Sock tuah! Lost knee high finally found in lint trap - The Beaverton

Sock tuah! Lost knee high finally found in lint trap

REGINA – A local woman is celebrating tonight after finding her long lost work sock in the last place she looked – the lint trap of her dryer.

“There’s really only a few places that missing can go when they disappear in the laundry,” local nightlife hostess Marissa Simpson said, clutching the rediscovered sock happily. “Behind the drum, the lint trap, and real Christian purgatory. I’m just glad it wasn’t the last option.”

Much like a magician with a very specific sick fucking fetish we can’t name on this website, dryers are known for making socks disappear. But when Simpson’s sock went missing, she assumed the sock would turn up somewhere else entirely.

“I looked in the washer, and behind the washer, and in the hallway, and in the laundry bin,” she listed thoughtfully. “I didn’t even think about checking the dryer again until the next day, which was kind of stupid of me, I guess.”

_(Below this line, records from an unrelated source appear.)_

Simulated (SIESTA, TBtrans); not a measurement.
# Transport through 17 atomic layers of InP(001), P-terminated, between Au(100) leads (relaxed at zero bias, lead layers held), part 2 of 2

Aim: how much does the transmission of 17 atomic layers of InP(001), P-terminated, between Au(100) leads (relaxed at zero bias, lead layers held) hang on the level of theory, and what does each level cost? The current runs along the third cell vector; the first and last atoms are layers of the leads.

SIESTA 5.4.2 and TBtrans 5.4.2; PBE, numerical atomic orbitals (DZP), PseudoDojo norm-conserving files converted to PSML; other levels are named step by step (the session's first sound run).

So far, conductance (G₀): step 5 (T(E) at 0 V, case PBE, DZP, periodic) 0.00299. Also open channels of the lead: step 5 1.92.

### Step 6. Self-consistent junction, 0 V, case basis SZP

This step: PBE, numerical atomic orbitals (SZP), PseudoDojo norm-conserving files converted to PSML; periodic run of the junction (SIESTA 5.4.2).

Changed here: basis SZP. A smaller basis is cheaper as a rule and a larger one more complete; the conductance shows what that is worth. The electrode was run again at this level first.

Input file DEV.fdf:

When Simpson checked the drum, it was totally empty – much like a magician’s hat during another one of his depraved displays of witchcraft. Then, Simpson thought she’d check somewhere a little more farfetched – the dryer’s lint trap, a notoriously small tray that seems like an unlikely place to find a sock as large as a knee high.

“Lo and behold, there it was – a long black sock in that thang,” Simpson smiled. “It all worked out. Maybe Mondays aren’t so bad, after all.”

Simpson is accepting in-person congratulations at her workplace, the White Rabbit – Regina’s only place for reliably disgusting live magic entertainment.